Thursday, June 12, 2025

Solr query with n-gram

A Search story with Solr N-Gram part 2


Querying our index

In part 1 of this search story I described the setup we did to create a custom Solr index in Sitecore that had a few fields with the n-gram tokenizer. 

A small recap: we are trying to create a search on a bunch of similar Sitecore items that uses tagging but also free text search in the title and description. We want to make sure the users always get results if possible with the most relevant on top.

In this second part I will describe how we queried that index to get what we need. We are trying to use only solr - not retrieving any data from Sitecore - as we want to be ready to move this solution out of the Sitecore environment some day. This is the reason we are not using the Sitecore search layer, but instead the SolrNet library.


Query options and basics

Let's start easy with setting some query options.
var options = new QueryOptions
{
  Rows = parameters.Rows,
  StartOrCursor = new StartOrCursor.Start(parameters.Start)
};
We are just setting the parameters for paging here - number of rows and the start row.
var query = new List<ISolrQuery>()
  {
    new SolrQueryByField("_template", "bdd6ede443e889619bc01314c027b3da"),
    new SolrQueryByField("_language", language),
    new SolrQueryByField("_path", "5bbbd9fa6d764b01813f0cafd6f5de31")
  };
We start the query by setting the desired template, language and path.
We use SolrQueryInList with an IEnumerable to add the tagging parts to the query but as that is not the most relevant part here I will not go into more details. You can find all the information on querying with SolrNet in their docs on Github.


Search query

The next step and most interesting one is adding the search part to the query.
if (!string.IsNullOrEmpty(parameters.SearchTerm))
{
  var searchQuery = new List<ISolrQuery>()
  {
    new SolrQueryByField("titlestring_s", parameters.SearchTerm),
    new SolrQueryByField("descriptionstring_s", parameters.SearchTerm),
    new SolrQueryByField("titlesearch_txts", parameters.SearchTerm),
    new SolrQueryByField("descriptionsearch_txts", parameters.SearchTerm)
  };
  var search = new SolrMultipleCriteriaQuery(searchQuery, SolrMultipleCriteriaQuery.Operator.OR);
  query.Add(search);
  options.AddOrder(new SortOrder("score", Order.DESC));
  options.ExtraParams = new Dictionary<string, string>
  {
      { "defType", "edismax" },
      { "qf", "titlestring_s^9 descriptionstring_s^5 titlesearch_txts^2 descriptionsearch_txts" }
  };
}
else
{
  options.AddOrder(new SortOrder("__smallupdateddate_tdt", Order.DESC));
}

What are we doing here? First of all, we check if we actually have a search parameter. If we do not, we do not add any search query and keep the sorting as default - being the last update date in our case. 

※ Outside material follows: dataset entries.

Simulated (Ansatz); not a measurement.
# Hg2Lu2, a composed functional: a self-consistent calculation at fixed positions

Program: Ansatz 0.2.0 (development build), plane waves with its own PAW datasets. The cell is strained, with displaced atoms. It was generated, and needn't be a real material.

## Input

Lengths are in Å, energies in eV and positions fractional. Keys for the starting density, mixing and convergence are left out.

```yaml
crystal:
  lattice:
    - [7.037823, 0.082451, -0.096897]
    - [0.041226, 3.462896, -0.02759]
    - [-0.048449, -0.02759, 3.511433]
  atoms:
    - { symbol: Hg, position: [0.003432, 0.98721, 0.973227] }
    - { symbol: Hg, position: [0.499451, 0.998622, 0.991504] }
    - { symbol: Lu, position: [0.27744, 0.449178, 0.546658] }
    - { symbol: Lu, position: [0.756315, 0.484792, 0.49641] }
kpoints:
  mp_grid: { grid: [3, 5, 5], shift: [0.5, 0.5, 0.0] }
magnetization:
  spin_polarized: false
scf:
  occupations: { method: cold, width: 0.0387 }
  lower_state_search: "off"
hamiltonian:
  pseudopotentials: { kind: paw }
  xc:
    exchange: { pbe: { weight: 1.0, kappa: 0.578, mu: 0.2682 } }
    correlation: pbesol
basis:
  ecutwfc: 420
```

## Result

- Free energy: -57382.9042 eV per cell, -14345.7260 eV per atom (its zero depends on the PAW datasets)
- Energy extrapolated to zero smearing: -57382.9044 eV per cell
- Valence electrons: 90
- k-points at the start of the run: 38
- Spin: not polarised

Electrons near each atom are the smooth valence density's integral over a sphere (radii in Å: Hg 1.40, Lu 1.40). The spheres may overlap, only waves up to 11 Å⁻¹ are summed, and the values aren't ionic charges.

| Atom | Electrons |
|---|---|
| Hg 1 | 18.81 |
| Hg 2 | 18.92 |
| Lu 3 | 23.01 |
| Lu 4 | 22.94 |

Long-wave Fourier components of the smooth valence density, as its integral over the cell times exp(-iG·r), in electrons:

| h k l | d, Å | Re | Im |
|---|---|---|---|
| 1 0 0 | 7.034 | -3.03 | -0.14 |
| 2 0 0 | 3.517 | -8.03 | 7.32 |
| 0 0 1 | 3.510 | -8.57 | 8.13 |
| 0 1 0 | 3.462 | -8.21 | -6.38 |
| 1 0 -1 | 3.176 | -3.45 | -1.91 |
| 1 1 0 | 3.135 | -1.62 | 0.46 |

But what if we do have a search string? We make a new solr query that combines 4 field queries. We search in the string and ngram version of the title and description. We combine the field queries with an OR operator and add the query to the global solr query. 

We then set the sorting on the score field - this is the score calculated by solr and indicating the relevancy of the result. 

Last we also add extra parameters to indicate the edismax boosting we want to use. We boost the full string matches most, and also title more than description. 

This delivers us the requirements we wanted:
  • search in title and description
  • get results as often as possible
  • show exact matches first
  • get the most relevant results on top


Wrap up

To wrap things up we combine everything and execute the query:
var q = new SolrMultipleCriteriaQuery(query, SolrMultipleCriteriaQuery.Operator.AND);
logger.LogDebug($"[Portal] Information center search: {solrQuerySerializer.Serialize(q)}");
var results = await solrDocuments.QueryAsync(q, options);
Next to gathering the results note that we can also use the provided serializer to log our queries for debugging.

As a final remark I do need to add that a search like this needs fine-tuning. That is tuning the size of the ngrams and also tuning the boost factors. Change the parameters (one at a time) and test until you get the results as you want them.

And that's it for this second and final part of this ngram search series. As mentioned in the first post, this information is not new and most of it can be found in several docs and posts but I though it would be a good idea to bring it all together. Enjoy your search ;)

Wednesday, June 4, 2025

Search with Solr n-gram in Sitecore

A Search story with Solr N-Gram 

For a customer on Sitecore XM 10.2 we have a headless site running JSS with NextJS and a very specific search request. 
One section of their content is an unstructured bunch of help related articles - like a frequently asked questions section. This content is heavily tagged and contains quite a bit of items (in a bucket). We already had an application showing this data with the option to use the tags to filter and get to the required content. But now we also had to add free text search.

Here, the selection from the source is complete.